Santa (aka: Lying to your Children)
Posted on November 21, 2008
I have been bouncing this idea around my head, and I am not sure what to do about it. Chloe, at this point, really doesn’t have an idea who Santa Claus is. I just recently busted out the Christmas DVD’s my mom gave us last year, and she has been obsessively watching “Frosty the Snowman.” At the end of the movie, Santa shows up to save Frosty, and Chloe turns to me and says, “Mommy, what’s that?”
Last year, we didn’t tell her Santa brought presents, and we have never explained to her that if you ask him for something for Christmas, he just might bring it. I think it was just easier, considering the likelihood of us EVER spending a Christmas at home, to just skip over that part of the myth so we didn’t have to answer any questions as to how Santa Claus knew she was at Mama and Papa’s house.
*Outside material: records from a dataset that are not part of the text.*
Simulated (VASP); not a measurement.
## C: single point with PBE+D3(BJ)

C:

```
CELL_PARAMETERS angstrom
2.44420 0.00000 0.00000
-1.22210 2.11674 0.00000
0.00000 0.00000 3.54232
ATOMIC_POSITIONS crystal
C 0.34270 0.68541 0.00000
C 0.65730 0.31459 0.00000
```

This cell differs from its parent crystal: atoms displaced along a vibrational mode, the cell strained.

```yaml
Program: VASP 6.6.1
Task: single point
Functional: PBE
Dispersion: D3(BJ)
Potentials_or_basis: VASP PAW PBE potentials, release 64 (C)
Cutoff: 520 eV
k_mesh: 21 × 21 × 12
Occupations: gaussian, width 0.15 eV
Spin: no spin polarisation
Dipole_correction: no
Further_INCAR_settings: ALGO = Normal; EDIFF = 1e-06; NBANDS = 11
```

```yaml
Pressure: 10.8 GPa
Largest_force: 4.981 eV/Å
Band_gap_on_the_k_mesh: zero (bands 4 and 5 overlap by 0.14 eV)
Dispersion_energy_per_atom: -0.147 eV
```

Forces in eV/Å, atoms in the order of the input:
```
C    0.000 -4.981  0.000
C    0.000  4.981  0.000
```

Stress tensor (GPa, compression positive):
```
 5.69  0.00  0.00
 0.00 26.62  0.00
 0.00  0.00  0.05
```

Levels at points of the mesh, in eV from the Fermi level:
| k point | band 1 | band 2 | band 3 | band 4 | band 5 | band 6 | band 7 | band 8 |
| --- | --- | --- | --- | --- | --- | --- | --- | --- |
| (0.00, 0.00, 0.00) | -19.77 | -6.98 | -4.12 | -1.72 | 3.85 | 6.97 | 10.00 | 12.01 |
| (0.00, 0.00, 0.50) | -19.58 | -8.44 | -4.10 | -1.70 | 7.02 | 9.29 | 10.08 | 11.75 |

I think this would be the year to introduce it. She’s a lot more aware of things, her memory is improving, and we are going to be home on Christmas Day.
But, I have to admit, I never really believed in Santa, and it didn’t bother me. I still enjoyed “playing” for my sister who did believe. We still got what we “asked Santa” for, and I always loved the stocking presents. Now, as a parent, I have a hard time lying to my child. I have heard stories of kids who found out Santa was a myth and they would be angry. For the first time, they realized that parents lie, and they had a difficult time trusting their parents after that.
We’re not religious people, and I already have a hard time with Christmas in general. I have to admit that I feel like a total hypocrite. I justify by telling myself that we celebrate the meaning of family on Christmas. That we celebrate loving and being loved, and all the trappings are just symbols of that. We don’t believe in ghosts, but we celebrate Halloween. We don’t believe in saints, but we celebrate Valentines day. We’re barely Irish but we celebrate Saint Patrick’s Day. So, Christmas is just another holiday that is an excellent excuse for everyone to get together.
Santa is definitely an important part of the Christmas tradition. But I am still on the fence. I think we could go one more year without having to include the “he brings you presents” part of the myth, but some day we are going to have to discuss this with Chloe, and I am just not quite sure what I am going to say. Thoughts? How important is Santa Claus? And if we tell Chloe the truth, how likely is it that she will ruin it for some other child who does believe?
My kids believe in Santa. But at our house he only brings one thing. You can ask for as many as you like, but you get 1 – he’ll choose from your list. It’s more the personification of the season for me. And the picture of them on his lap.
Well, to be precise, Santa isn’t part of the Christian tradition at all, except as an extension of a bishop who was particuarly generous with gifts in the early years of the Church. So, I guess you’re safe with Santa.
I’d say to have fun with Santa, but don’t promise he’ll bring absolutely anything she wants.
It’s really fun trying to sneak around and get the gifts under the tree and the stocking filled without being caught. Children love to believe in things that are magical. Santa is a fun right of passage in my book. We all figure it out one day, there is no big fat man who squeezes down the chimney, but there are loving parents who buy extra gifts for under the tree for those who believe just a little bit longer.
You totally have to do the Santa thing. If you don’t do Santa then you can’t do the other fun things like the Tooth Fairy or Easter Bunny.
We explained that Santa was a symbol, a magical expression of generosity. She still believes because we were able to tell her he is based on a real guy, but she doesnt think the mall Santa is the Santa, or that he brings whatever she asks for.
It helps us underscore the meaning of Xmas that we want her to have, instead of the other possible interpretations.